Christmas is almost upon us and, if you take your cue from TV-ads, you’d think everyone was absolutely thrilled about that. However, the chances are that there’s a part of you that’s a bit nervous because, in reality, the expectations we place on Christmas, and the pressure it puts on our relationships, can be massive. Whether you’re attending or hosting a family Christmas, or planning to avoid it altogether, here are some tips for managing your Christmas stress more effectively this year:
1. Christmas is the perfect storm when it comes to emotions: people are tired, away from their home environment (or have guests), there’s a lot of rich food and alcohol, a huge expectation of ‘fun’ and ‘togetherness’ – not to mention the old ‘family buttons’ waiting to go off at a moments notice. Add all these factors together, and the chances are that something or someone’s going to have a wobble. It’s not the end of the world if it does; the trick is not to overreact. Keep an eye on your feelings and if you notice that you’re getting wound up, step outside or pop into the bathroom and take ten mindful breaths: focus on the feeling of the breath as it comes in and flows out; notice the feeling of your stomach rising and falling. Once you feel like you’re really ‘in’ your body again (rather than going ‘out’ of your mind), you can rejoin the fun!

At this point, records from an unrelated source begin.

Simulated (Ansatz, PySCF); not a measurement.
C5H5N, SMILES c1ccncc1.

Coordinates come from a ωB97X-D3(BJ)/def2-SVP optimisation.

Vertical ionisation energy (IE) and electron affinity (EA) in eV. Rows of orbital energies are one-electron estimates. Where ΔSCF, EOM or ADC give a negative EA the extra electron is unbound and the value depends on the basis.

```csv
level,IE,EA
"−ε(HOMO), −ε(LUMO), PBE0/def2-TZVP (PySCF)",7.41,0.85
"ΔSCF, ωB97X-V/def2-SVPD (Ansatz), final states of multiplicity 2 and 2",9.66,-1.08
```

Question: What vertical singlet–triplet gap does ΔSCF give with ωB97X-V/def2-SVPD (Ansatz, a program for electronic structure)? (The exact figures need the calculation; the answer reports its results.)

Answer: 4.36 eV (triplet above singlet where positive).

2. The pressure to ‘conform’ at Christmas can be really challenging if you’re single, divorced, childless, without family or estranged from your family. It can be easy to feel oppressed and alienated by the status quo, especially as Christmas now seems to start on November 6th! If you’re feeling ‘left out’ or the family oddball, it’s important to get some perspective on your situation and not allow yourself to feel victimised. The media portrayal of Christmas is a fantasy that, in reality, exists in very few homes, and the fact is that nobody can make you feel like an ‘oddball’ without your permission.
3. The social pressure to overextend yourself financially at Christmas is very strong. Your relationship with money is one that comes under a lot of stress at Christmas, and you may find that a lot of old unconscious patterns get played out in this arena. When you add that to competition dynamics between siblings, wanting to impress your parents, or trying to give your children ‘a good Christmas’ to make up for a relationship breakdown, things can spiral out of control quite easily. This year, see if you can bring your awareness to your relationship with money, and try and make it a healthier one. A calm and loving Christmas is the one that will be remembered fondly, not the one where the most debt was incurred.
4. Bringing together your extended family for a few days sometimes feels more like a psychology experiment than a good idea for a party! Depending on your family, the chances are that some of you are more psychologically mature than others because psychological maturity is not something that comes with the length of life, but the depth of it. Grandparents are just as capable of behaving like children as anyone else, particularly when they don’t get their own way! All families are ‘systems’ and each person in the family plays a role. This year, try to see if you can feel when you’re moving into that role, and work out whether it’s really ‘you’ anymore… Just one person shifting their awareness to a higher level, and refusing to ‘buy into’ the family dynamic, can help everyone remain in a more adult frame of mind. Be the change you wish to see, and see what changes…
5. No matter what’s going on around you, keeping yourself physically and mentally healthy during Christmas will reap huge rewards. If you’re planning to have a blow-out on Christmas lunch, be aware that the sugar-crash in the afternoon after it is likely to lead to a lot of frayed tempers. Add to that the exhaustion of the hosts and cooks, and the effects of alcohol, and there’s a strong possibility that someone will lose it. The best thing to do is to get out of the house and go for a walk – the exercise will help you physically and emotionally and you won’t be around when someone wakes up grumpy as hell from their post-lunch nap with a hangover and sugar-crash! In fact, the more people you can persuade outdoors for a walk, the better.
By having a healthier perspective on Christmas this year, you stand a greater chance of creating happy memories for all of you. Dial down your expectations, and dial-up your compassion for yourself and for others on this stressful day. Whatever your family dynamics, you can make it a more enjoyable Christmas for yourself and whoever is around you by being aware of your feelings, and managing them intelligently.
Peace and goodwill to all men. That includes yourself, and even your annoying relatives.